[SUMMARY] Weird Numbers (#57)

Discussion in 'Ruby' started by Ruby Quiz, Dec 8, 2005.

  1. Ruby Quiz

    Ruby Quiz Guest

    In reading through all the interesting solutions to this quiz, I noticed two
    things. Some solutions were easy to follow and have clever ways to do the work.
    Others were very fast, thanks to good optimizations. Let's examine one of each.

    First, here is Brian Schroeder's complete solution (minus a line I removed):

    #!/usr/bin/ruby

    # Break early version, checking if a number is weird
    def weird_number(n)
    sum = 0
    subset_sums = Hash.new
    subset_sums[0] = true
    for d in 1...n
    next unless n % d == 0
    # Calculate sum of all divisors
    sum += d
    # Calculate sums for all subsets
    subset_sums.keys.each do | s |
    return false if s + d == n
    subset_sums[s + d] = true
    end
    end
    sum > n
    end

    def weird_numbers(range)
    range.select { | n | weird_number(n) }
    end

    # Argument parsing
    raise "Input exactly one number" unless ARGV.length == 1

    max = ARGV[0].to_i

    # Call it
    puts weird_numbers(1..max)

    This code is not blazing fast, but it's easy to follow and a unique approach.
    That's worth a look, I think.

    All the action is in weird_number(), which just returns true or false to
    indicate if the passed argument is indeed weird. It begins by initializing an
    overall sum variable and a Hash for subset_sums. Notice that 0 is added to
    subset_sums here. We will look at that more in a bit. (All the values of this
    Hash are set to true, but they are really unused. Brian just wanted the unique
    property of Hash keys.)

    The method then walks from 1 to the number, looking for divisors. When a
    divisor is found, it's added to the sum and then added to each previous
    subset_sum (or just 0 on the first occurrence). Each time a new subset_sum is
    generated, the total is checked against the number itself. This allows the code
    to return an early false, when it finds a match.

    If none of the subset_sums short-circuited the process, a final check is made to
    ensure that the overall sum exceeds the number. When it does, a weird number is
    found.

    The rest of Brian's code is just argument parsing, the search through the range
    of numbers, and output. This is very simple stuff.
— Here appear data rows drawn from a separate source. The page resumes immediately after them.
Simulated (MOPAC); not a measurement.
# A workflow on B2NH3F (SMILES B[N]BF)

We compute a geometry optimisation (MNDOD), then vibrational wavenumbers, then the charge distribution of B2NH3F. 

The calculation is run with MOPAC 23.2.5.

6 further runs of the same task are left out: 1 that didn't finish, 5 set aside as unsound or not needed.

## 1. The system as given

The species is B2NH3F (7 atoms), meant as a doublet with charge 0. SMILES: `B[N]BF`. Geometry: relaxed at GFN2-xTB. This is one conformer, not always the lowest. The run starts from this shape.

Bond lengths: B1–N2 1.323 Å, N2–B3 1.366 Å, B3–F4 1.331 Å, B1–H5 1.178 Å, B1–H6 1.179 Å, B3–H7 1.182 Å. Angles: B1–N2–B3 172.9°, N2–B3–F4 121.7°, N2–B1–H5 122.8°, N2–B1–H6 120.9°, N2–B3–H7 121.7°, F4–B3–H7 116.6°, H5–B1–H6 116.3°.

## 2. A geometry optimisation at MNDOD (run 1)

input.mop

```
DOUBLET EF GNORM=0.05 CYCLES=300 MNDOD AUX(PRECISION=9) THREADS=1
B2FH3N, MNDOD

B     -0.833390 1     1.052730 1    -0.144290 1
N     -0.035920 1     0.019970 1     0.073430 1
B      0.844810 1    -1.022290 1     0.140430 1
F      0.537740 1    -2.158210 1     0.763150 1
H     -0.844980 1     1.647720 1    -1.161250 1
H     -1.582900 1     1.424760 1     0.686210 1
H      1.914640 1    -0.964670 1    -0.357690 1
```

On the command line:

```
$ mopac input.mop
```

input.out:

    I might suggest one change and that would be that printing the numbers as they
    are found makes the wait a little less tedious, I think. That's an easy fix.
    The last line of code can be switched to:

    (1..max).each { |n| puts n if weird_number n }

    Brian's code needs over a minute to find the weird numbers from 1 to 10,000.
    That's the downside. If you want to do it faster, you have to find some
    shortcuts and some submitters found great ones.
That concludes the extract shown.